What Happened: Netflix said Tuesday it will offer video games in its existing subscription plans at no additional cost and will initially focus on games for mobile devices.
Netflix had identified the video game “Fortnite” as one of its biggest rivals way back in 2019.
“We compete with (and lose to) Fortnite more than HBO,” the company said in a letter to shareholders that year.
Confrontation with Apple: Nevertheless, Netflix’s expansion into video games could put the company in direct competition with Apple’s gaming subscription service, Apple Arcade. The service is included as part of the “Apple One” subscription or for a monthly fee of $4.99.
Netflix would also require approval from Apple to stream games in the iOS app. Apple requires services that stream games to release each game separately for individual listing and review on the App Store.
The company’s App Store policies have resulted in cloud gaming platforms of multiple companies being denied entry into the App Store. Apple has prevented Microsoft Inc.’s (NASDAQ: MSFT) game streaming service xCloud, Alphabet Inc. (NASDAQ: GOOG), (NASDAQ: GOOGL) subsidiary Google’s Stadia, and other gaming platforms from entering the App Store.

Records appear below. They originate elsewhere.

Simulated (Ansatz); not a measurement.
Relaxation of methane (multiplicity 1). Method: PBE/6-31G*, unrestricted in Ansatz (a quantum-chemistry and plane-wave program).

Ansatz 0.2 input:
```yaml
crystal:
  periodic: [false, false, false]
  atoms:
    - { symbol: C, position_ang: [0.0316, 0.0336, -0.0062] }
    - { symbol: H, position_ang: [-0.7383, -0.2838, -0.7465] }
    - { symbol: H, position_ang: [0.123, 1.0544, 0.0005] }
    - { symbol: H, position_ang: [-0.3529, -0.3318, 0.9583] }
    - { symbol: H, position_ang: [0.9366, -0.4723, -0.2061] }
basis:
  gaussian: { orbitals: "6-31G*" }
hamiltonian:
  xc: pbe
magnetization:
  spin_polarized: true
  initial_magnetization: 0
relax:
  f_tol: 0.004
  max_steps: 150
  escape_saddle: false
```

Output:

Epic Games lawsuit: “Fortnite” game developer Epic Games Inc. filed a lawsuit against Apple last year after the game was removed from the App Store as Epic Games tried to bypass a 30% cut charged on in-game purchases. Apple has rejected third-party payment tools for in-app purchases. Microsoft has sided with Epic Games in the lawsuit.
It was reported on Wednesday that several analysts are cautious about Netflix’s push into video games.
Price Action: Netflix shares closed almost 3.3% lower in Wednesday’s trading at $513.63, while Apple shares closed 0.5% lower at $145.40.